Blackstone writes down a third of its private investments

The New York-based private equity firm said one-third of the private companies in its private equity portfolio faced write-downs of some kind, as president Tony James revealed a $68m Q3 private equity loss.

The Blackstone Group has written down a third of its private corporate investments within its private equity portfolio, president and chief operating officer Tony James said today.

Speaking as the New York-based firm reported a total $509 million loss in the three months to the end of September, James said Blackstone’s private equity portfolio had lost 7.5 percent of its overall value owing to the current market turmoil.

However James said during a conference call with journalists that a third of the firm’s private corporate assets – excluding investments in public corporations – had faced some form of write-down. He added that around two-thirds of the portfolio had been “written-up or [remained] flat”. James declined to name specific asset write-downs.

During the same period last year, Blackstone – which went public in June 2007 – earned $227.3 million profit from its private equity portfolio, compared to $92.4 million for the second quarter of 2008. During the three months to the end of September, private equity lost $68.3 million.

The financial market volatility impacted the firm, James said, but he insisted the current market environment was ideal for investors. The best private equity and real estate returns could be gained during “market meltdowns”, he said, when asset prices were depressed. “We expect this current market meltdown to be no different.”

Blackstone’s existing portfolio companies, though, were preparing themselves for a “severe recession”, with the chief executive officers of those companies last month having been recalled to a Blackstone summit in an effort to update contingency plans first drawn-up in late 2006. “We asked them to go back to the drawing board [and prepare for] a much more severe recession,” James added.
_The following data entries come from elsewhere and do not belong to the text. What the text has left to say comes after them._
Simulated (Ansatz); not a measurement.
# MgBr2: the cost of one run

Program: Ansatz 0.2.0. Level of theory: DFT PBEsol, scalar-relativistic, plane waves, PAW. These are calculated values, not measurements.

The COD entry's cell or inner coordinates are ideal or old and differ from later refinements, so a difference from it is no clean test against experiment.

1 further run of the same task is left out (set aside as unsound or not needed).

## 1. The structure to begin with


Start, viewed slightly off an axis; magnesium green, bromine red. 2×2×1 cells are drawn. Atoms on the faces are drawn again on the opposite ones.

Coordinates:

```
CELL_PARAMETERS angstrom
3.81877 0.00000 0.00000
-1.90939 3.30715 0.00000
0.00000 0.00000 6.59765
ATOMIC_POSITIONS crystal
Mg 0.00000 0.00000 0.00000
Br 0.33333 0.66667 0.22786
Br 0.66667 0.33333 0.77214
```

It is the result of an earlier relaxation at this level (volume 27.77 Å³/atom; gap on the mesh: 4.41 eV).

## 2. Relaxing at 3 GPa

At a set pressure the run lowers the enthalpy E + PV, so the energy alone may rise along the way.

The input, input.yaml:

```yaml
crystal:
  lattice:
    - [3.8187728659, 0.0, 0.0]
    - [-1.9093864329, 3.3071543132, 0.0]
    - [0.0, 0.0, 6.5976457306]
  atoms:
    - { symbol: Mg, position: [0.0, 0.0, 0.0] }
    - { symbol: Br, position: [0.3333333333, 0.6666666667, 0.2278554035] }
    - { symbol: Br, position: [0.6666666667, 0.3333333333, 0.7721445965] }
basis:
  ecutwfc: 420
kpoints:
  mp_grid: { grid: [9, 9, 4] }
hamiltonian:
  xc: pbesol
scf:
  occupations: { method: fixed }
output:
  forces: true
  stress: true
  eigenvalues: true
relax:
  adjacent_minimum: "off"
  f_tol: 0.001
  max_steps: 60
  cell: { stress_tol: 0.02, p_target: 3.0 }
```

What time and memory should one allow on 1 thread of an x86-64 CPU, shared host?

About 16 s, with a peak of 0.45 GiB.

During the call, James stressed Blackstone’s private equity and real estate funds were closed funds, with LPs locked into the life of the vehicle. He said fundraising was difficult for all GPs, as investors struggled with the denominator effect and declining distributions from existing investments. Blackstone, he added, was not expecting to be affected by LP defaults, saying: “We don’t expect anyone having any trouble making their capital calls.”

Capital from limited partners deployed totaled $1.5 billion in the third quarter, a decrease from $2.3 billion for the same period last year.

James said Blackstone had a $13 billion real estate “war chest” of uninvested capital which it was preparing to deploy during the downturn. He expected real estate prices to come down further, forcing over-leveraged buyers to sell at discounted prices. As debt matured over the coming years, James said, investment opportunities would be some of the most attractive since the RTC in the 1980s and 1990s.

Blackstone chief executive Stephen Schwarzman said during the call that the firm was facing a “remarkable period of buying assets at low prices in almost all the asset classes we invest in throughout the firm”.